It was just another ordinary hectic day in the library. To be honest, says Thomas McCarthy, it has been an ordinary hectic day for nearly 30 years.
Despite all the talk of computers and new technology it's the voracious appetite for books that really keeps the place buzzing. The traffic in books is enormous, even in a branch library in the heart of a working-class district. This week, one branch, five boxes, nearly 100 requests and returns fulfilled for other branches within Cork.
And each branch will have its own boxes and bundles. It's really a source of constant amazement and joy; this love of books, this endless hunt for a really good read.
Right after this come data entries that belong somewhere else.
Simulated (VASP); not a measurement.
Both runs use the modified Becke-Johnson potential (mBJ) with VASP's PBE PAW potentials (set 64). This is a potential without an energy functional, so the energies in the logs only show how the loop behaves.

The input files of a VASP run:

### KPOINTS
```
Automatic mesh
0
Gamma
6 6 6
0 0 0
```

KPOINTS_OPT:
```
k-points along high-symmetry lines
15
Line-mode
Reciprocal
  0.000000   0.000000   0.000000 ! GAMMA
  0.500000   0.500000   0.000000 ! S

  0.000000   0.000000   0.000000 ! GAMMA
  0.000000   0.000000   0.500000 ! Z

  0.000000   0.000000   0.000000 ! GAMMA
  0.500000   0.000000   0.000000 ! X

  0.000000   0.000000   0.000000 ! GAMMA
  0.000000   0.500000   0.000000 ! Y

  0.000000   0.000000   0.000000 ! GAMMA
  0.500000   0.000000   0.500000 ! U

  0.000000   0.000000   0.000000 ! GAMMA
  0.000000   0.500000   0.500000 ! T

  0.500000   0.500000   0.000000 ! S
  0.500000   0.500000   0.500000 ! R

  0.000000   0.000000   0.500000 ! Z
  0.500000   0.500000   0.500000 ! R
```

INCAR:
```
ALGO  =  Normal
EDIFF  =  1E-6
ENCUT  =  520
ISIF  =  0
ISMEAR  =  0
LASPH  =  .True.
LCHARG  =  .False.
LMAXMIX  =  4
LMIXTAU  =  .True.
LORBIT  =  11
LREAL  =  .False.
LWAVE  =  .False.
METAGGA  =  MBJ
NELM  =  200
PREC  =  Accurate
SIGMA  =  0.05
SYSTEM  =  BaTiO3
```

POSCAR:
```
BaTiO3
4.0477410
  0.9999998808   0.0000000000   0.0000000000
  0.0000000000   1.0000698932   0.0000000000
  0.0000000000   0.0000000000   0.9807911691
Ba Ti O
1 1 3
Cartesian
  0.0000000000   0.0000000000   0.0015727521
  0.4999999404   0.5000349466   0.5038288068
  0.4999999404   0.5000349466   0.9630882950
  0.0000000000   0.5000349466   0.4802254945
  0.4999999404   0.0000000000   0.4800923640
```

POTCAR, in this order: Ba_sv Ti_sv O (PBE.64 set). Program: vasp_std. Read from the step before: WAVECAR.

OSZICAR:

Imagine what the traffic in books must be like in Frank O'Connor's own service, the Cork County Library. Its vast mobile routes alone, stretching over 100 miles across, serve more than 500 service points, from chic Conna near the Waterford border to the western yachting havens of Schull and Roaringwater Bay.
But inside the buzz of books, there's this new inner circle, a bank of computers. Sure enough, two special events occurred last week: the new Microsoft Vista and the announcement that the last Harry Potter book will see the light of day in late July. We saw the news of Harry Potter as it was flashed across the MSN home-page. A nine-year old who was about to begin her search for an up-to-date map of Australia screamed to her companions: "Harry Potter is coming out in July. We'll have it for the holidays!" And we went to the calendar on the wall and put a ring around that fateful day in high summer. Another red-letter day in the book trade.
And right now, in comes an eager youngster looking for a book on Windows Vista. We don't have one. But we'll soon have one, to join the books on Fortran, Publisher, AppleMac and WindowsXP shelved at the very beginning of the non-fiction shelves, very close to books on witchcraft, the occult, the paranormal.
What strange bedfellows these books make, so close to each other. What conversations they must have, late at night, when the library is closed to its constant readers. But computers have already generated many more books than witchcraft. In this they have failed to grant us their own first wish: a paperless world.
Remember that promise? Everything would become virtual, there would be no more paper.
What a laugh. Nothing creates more paper than a computer workstation. Ask any parent or teacher. The supreme irony of Microsoft is that it will morph into a publishing house in the decades to come: it will become the Macmillan or Gallimard of the future.
I'm not complaining. In fact, I'm thrilled. It's part of the victory of trees over circuit boards. We still need to draw out knowledge from trees, from tactile substances. Like children in the library today, we need to be able to touch and hold the vessels that contain knowledge. And today was also hectic with last-minute CAO applications. Their site is slow-moving.
A young teenager is crying. Her mother consoles her. After two hours of the website "hanging", chewing pencils, texting concerned friends, she throws in the towel. She'll try again in a friend's house tonight. Beside her, a new borrower, Ali, manipulates a chess-game on the PC.
I've had many conversations with his father, a gracious and highly educated man. Beside him Mr and Mrs **** from Nigeria search for NASC information through Google. I show them a story I'd read earlier, about African immigration in Minnesota. They read how employment among Somali refugees has risen from 20 to 80 per cent since 2000. They learn how permission has been given to stamp every dollar in Minnesota with the message "This dollar was earned by a recently arrived immigrant".
Yesterday, they were depressed and a little frightened by a newspaper headline about refugees cheating on welfare payments. "We don't cheat, we want to work, straight away," the woman tells me: a proud woman, with that very particular self-reliance of Nigerians.
Beside them, Britney, Jason, Jordan and Chelsea, the lively Murphy children from the new houses built by Cork City Council, exchange jokes via MSN Messenger. They are all constant readers, taking a break from books by taking a stroll through the computers.
There's a great intensity to their communication, sharing, teasing, larking. They grow more intelligent and lively with every day that passes. I wonder what will become of them?
Will they become van-drivers or chemists, cleansing department operatives or dentists?
Despite the odds that are loaded against children from Cork's northside, you can't keep a good kid down. Just last year six teenagers who used this library won places at university.
Now, I see that Jason has placed his street-scarred left hand on a copy of Harry Potter and the Philosopher's Stone. The word is out. Through the great network of Microsoft that spins across the world, a message has flashed on a screen in a busy branch library in Cork's northside. It has fallen upon native-born children and non-nationals alike: the Wizard is coming. Hang on to your books.